By next September, people will be legally allowed to carry concealed weapons on public-college campuses in Texas.
But David Smith-Soto, a senior lecturer in multimedia journalism at the University of Texas at El Paso, thinks the law is a bad idea. He hopes it will be challenged in court and never go into effect. Mr. Smith-Soto has written blog posts about why he’s against the law, and he’s hung a sign in his classroom that symbolically declares the space a gun-free zone.
The El Paso professor’s protest got wider exposure after a Fox News television station interviewed him, and now it’s drawing support from professors on other campuses, too.
Of course, not every academic is against such laws. A lawsuit filed on behalf of a professor of law at the University of Missouri at Columbia challenges a ban on guns on the Missouri system’s campuses.
But advocates of keeping campuses gun-free have been attracting more attention recently, especially after the fatal shooting of a professor on a Mississippi campus last week.
The Chronicle spoke with Mr. Smith-Soto about why he’s been so outspoken on the issue. The following conversation has been edited for length and clarity.
Q. I understand you put up a sign in your classroom that says “no guns allowed.” When did you hang that up?
A. The minute that the governor signed that legislation, I put up my sign outside the door, and then I moved it inside the classroom, because I don’t want guns in my classroom.
Q. What compelled you to put that up?
A. I was so angry about the whole thing. I just went to my printer, printed it, and put it up the minute he signed that bill. I consider that law, like I said before, one gun too far. Guns belong wherever they belong, but they don’t belong in my classroom — or anybody’s classroom, for that matter.
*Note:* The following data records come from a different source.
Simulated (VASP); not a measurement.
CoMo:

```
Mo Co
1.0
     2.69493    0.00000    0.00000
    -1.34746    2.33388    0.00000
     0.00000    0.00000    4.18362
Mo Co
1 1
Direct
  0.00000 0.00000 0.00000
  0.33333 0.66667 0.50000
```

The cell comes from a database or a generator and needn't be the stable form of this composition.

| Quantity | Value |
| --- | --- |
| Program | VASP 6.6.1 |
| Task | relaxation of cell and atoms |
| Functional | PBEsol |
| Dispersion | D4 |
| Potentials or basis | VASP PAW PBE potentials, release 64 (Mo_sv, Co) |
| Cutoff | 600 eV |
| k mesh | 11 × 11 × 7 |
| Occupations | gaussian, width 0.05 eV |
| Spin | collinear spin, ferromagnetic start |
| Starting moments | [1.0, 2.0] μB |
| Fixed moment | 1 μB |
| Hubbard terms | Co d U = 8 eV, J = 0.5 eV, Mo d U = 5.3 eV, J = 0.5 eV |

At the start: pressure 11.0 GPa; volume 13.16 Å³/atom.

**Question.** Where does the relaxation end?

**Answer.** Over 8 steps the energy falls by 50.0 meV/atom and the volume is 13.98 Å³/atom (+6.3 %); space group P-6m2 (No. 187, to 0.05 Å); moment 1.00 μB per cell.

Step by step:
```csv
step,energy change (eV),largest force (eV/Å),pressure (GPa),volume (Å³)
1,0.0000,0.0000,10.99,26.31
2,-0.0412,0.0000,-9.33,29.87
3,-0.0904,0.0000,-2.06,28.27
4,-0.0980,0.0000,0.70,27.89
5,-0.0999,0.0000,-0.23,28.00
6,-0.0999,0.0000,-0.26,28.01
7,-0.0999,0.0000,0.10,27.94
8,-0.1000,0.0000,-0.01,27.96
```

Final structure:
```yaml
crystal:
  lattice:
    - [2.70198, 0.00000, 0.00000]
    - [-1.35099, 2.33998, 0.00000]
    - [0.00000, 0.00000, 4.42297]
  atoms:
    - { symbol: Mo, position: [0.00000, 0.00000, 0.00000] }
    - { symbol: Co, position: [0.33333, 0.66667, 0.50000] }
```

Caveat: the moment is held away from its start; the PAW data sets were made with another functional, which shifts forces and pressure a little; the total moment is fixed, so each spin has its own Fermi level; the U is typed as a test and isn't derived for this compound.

Q. Where in the classroom is the sign?
A. Right now it’s inside my classroom on the bulletin board. First it was outside the door, but other professors use that. It’s a newsroom, it’s like a lab. And I didn’t want to infringe on anybody else’s problems or opinions, so I put it inside on the bulletin board.
Q. What’s the reaction from students to seeing that in the classroom?
A. The reaction has been like no reaction. They don’t care one way or the other; it’s not on their radar right now.
Q. What has your conversation with other faculty members or administrators been like?
A. I haven’t actually had a single conversation with anybody, but emails have been sent to me to show that there’s support among the faculty. It’s not overwhelming, you know, people are probably hesitant to stand up against the state law. But I did get a lot of support from UT at Austin; when they saw the interview that KFOX did of me, they immediately put around a petition to try to recruit 100 professors from every UT university to stand on the issue of no guns in the classroom.
Q. Have you signed the petition?
A. Mentally, emotionally, psychologically, spiritually, yes. I don’t know where it is for me to actually put my name down on something, but it’s pretty clear that I’m in favor of it.
Q. There are task forces at every University of Texas campus looking at how to carry out this legislation on campus. Is this something you anticipate trying to talk to the task-force members about?
A. Well, actually, right after the TV spot on Sunday, on Monday or Tuesday, my university, UTEP, put out a long memorandum to faculty showing the members of the task force designed to study the issue of implementing the law safely, and probably assigning certain areas of the university as gun-free, which the law allows.
I am not involved in that, and if I were asked I would not serve on that because I feel that it’s backwards-thinking. I don’t understand how any particular area of a campus can be gun-free, and not the entire campus. If a gun is dangerous in a child-care room, if a gun is dangerous in a laboratory, that same gun is dangerous in my classroom. So I think that they’re just trying to think the best they can out of a terrible situation, and I don’t have any sympathy for that line of thought.
Q. Was part of the university’s goal in sending out this list of task-force members to let professors know these are the people you can talk to about this issue?
A. Of course, yeah. They’re faced with this absolutely idiotic and cynical law, and they’re trying to do the best they can to abide by state law. So they’re going to try to put in as many gun-free areas as they can and try to make people feel as safe as they can, and I sympathize with that. I just don’t believe in that. I think the law is wrong. It needs to be challenged in court, and I think an injunction needs to be put in place so it does not go into effect in September of next year.
Q. I saw in your blog post that you mentioned last week’s shooting at Delta State University. How has that influenced your thinking and the broader thinking around the campus?
A. I don’t know about the broader thinking, I’m sorry, but it was that incident that brought the TV station into my classroom to see what I thought. They must have seen some of my writings on the issue. But [the Delta State shooting] was terrifying to me because Mississippi has very lax gun laws. I’m not 100 percent sure, but I believe they have a campus-carry law. And here we have one professor shooting and killing another. It’s a fantastically tragic reminder of what can happen in any situation where one person has a gun. Anybody can lose their temper. And a gun that’s in easy reach is dangerous.
Q. What do you hope happens in this next year before the legislation goes into effect, and where do you hope the discussion goes?
A. Well, I don’t know. I’m not in favor of a discussion. I’m adamant that the law is unfair and probably unconstitutional. I’m hoping that the law will be taken to court and it will never go into effect.